Millet bread recipe (no yeast)


This millet bread recipe makes a perfect breakfast bread and delicious accompaniment for vegetarian stews. The recipe bakes a bread with a moist and spongy crumb and crunchy crust. Little grainy millet beads are baked into the dough. It keeps well and stays moist for days as the millet grains are great for retaining moisture.

Millet seed bread
Millet seed bread

I use yellow millet (panicum miliaceum) grains in this recipe. The toasted, soaked and boiled grains form part of the dough and a small quantity of grains can also be used as topping for an interesting appearance and texture.

Millet bread recipe

This millet bread recipe uses sourdough as the raising agent, no yeast.

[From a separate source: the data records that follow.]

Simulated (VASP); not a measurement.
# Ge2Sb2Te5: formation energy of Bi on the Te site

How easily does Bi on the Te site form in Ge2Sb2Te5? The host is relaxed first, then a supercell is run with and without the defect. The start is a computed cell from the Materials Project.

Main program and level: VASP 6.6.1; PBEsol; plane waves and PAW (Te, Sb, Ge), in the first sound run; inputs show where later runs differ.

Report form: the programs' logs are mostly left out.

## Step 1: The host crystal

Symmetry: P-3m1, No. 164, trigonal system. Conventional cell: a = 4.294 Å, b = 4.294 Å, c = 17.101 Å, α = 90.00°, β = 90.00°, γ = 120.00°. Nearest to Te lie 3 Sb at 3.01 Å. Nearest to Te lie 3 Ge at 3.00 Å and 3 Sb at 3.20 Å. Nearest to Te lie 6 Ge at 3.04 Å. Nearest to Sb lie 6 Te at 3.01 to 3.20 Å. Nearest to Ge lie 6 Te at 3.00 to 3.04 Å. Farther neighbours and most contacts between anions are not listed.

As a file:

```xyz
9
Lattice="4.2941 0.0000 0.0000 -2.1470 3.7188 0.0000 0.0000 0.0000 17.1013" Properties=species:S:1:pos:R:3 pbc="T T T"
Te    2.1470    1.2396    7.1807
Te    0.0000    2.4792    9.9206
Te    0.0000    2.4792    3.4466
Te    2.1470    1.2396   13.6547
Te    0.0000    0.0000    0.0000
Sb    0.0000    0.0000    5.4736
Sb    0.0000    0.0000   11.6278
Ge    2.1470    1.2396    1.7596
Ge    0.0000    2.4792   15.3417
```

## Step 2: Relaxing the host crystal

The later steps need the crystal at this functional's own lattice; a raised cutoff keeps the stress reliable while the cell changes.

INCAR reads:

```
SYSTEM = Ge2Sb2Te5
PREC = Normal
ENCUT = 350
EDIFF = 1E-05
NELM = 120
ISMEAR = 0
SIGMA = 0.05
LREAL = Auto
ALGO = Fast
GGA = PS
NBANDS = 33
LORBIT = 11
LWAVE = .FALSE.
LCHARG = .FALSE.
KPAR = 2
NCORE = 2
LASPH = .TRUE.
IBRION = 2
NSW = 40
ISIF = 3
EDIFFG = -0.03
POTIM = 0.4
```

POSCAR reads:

Refresh your sourdough on the day before baking and also prepare the toasted millet seed soaker. You’ll then prepare the millet polenta, the main dough and proof the dough before baking it.

Millet bread
Millet bread

Day 1 – Prepare millet bread sourdough and soaker

Prepare sourdough

  • 40g sourdough starter
  • 100g white rye flour
  • 110g water

Combine all ingredients in a medium sized bowl, mix well, cover and leave to rest at room temperature for about 24 hours.

Prepare millet grain soaker

  • 100g millet grains
  • 250g water

Gently toast the millet grains to darken slightly and release their nutty flavour. Soak the millet grains in the cold water. Cover and keep at room temperature for about 24 hours.

Day 2 – How to make millet bread

Prepare main dough

  • 450g white bread flour (wheat)
  • 245g water
  • 55g yoghurt
  • 9g salt

For the loaf tin

  • 1 tsp sunflower oil
  • 1-2 tbsp millet grains
  1. Pour the millet grains and water into a saucepan and bring to boil. Simmer and cover for about 15 minutes until all the water has cooked away. Be watchful and stir often.
  2. Fluff up the millet with a fork, cover with a clean kitchen towel and set aside to cool.
  3. Combine 210g sourdough (rest goes back into the fridge for your next bake) and all main dough ingredients in a large bowl.
  4. Turn out onto your work surface and knead for about 10 minutes until you get a smooth, elastic dough.
  5. Place the dough back in the bowl, cover with a lid and leave to rest for about an hour.
  6. Add the boiled and cooled down millet, knead in carefully until evenly distributed.
  7. Place the dough back in the bowl, cover and leave to rest for about an hour.
  8. Oil a loaf tin with the sunflower oil. I use a pastry brush to do this.
  9. Deflate the dough, shape into a boule to fit into the loaf tin and carefully place the dough into the tin.
  10. Cover with a polythene bag to proof for 2 to 5 hours (depending on the temperature in your room). Alternatively, you can also proof the dough in the fridge for about 24 hours.
  11. Preheat the oven to 220°C.
  12. Bake for 10 minutes at 220°C, then for a further 40 minutes at 200°C.
  13. Cool on a wire rack.

Osterpinze Recipe – Austrian Easter Bread


Osterpinze is a delicious Easter bread, made with an enriched yeast dough (milk, eggs, egg yolks and butter) and flavoured with anise wine and lemon zest.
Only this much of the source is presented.